There are some times in life when I’m honest with myself – maybe I’ve had too little sleep, or it's low blood sugar or PMS – whatever it is… But something clicks over and I let my barriers down enough to be honest. And I hear this voice in my head saying, “I just wanna be free." I ask myself, “Am I free?”
Why do I feel this way? I have all my rights and freedoms. I’m a middle class, white Canadian, university educated, blah blah blah… what do I know about not being free?
But my soul has this craving for liberation, and all I want is to fly high up into the sky and scream at the top of my lungs.
Once in 2005, I went skydiving (okay, I went three times but that’s another story). I stepped out under the wing of that plane, and flung myself into the sky at a measly 4000 feet. All by myself, alone. The static line jump. After the shoot opened and I found myself peacefully floating above the breathtaking view of the greater Barrie area (if you detect a slight hint of irony here, you’re wrong and not wrong all at once – everything looks perfect from far away), I was actually and literally speechless for moments. Moments and moments and moments. Like, whatever – I have no idea how long it takes to do a 4000 foot jump – probably not long. But anyway, I was free. I floated silently for some amount of time and then suddenly remembered that this was worth celebrating.
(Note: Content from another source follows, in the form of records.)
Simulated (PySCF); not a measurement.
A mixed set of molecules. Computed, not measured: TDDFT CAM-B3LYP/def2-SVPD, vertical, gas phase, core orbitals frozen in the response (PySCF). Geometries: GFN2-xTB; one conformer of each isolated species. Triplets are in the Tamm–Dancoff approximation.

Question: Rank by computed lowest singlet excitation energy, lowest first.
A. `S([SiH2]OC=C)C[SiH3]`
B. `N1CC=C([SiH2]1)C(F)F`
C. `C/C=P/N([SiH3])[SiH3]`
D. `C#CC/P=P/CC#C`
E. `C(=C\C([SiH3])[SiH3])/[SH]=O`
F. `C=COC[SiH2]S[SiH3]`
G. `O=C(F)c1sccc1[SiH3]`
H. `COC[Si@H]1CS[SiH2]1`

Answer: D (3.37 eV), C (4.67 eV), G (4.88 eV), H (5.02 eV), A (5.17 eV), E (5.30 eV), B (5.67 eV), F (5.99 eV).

So I started to scream! I whooped and hollered, and hooted and howled, and felt like I was Jonathan Livingston and that nothing could stop me.
As I mentioned, it’s a whole other story about how I got my feet back on solid ground… But let me ask you right now:
Are you free? Are we??
Because there’s something inside you that needs to be let out; let go; let be; and set free.
Ask yourself at this moment, “What can I do to be free for just one second, right now?” And do it.
'Cause when that craving fades you’ll be back in the Matrix and, not that there’s anything wrong with that but, wouldn’t you rather be alive for just one second (and have everyone around you think you’re a weirdo) than let that feeling pass for another day?
If the answer you said is 'no', just ignore yourself and listen to me instead: yes! Go and strike a victory pose, or howl at the moon, or call your fiancée and tell her you freaking love her, or dance a little jig, or buy that plane ticket. In two seconds you’ll convince yourself back to conformity and you’ll have to wait until tomorrow (/ next week / next month / next year) for freedom to present itself again.
Written from an open place.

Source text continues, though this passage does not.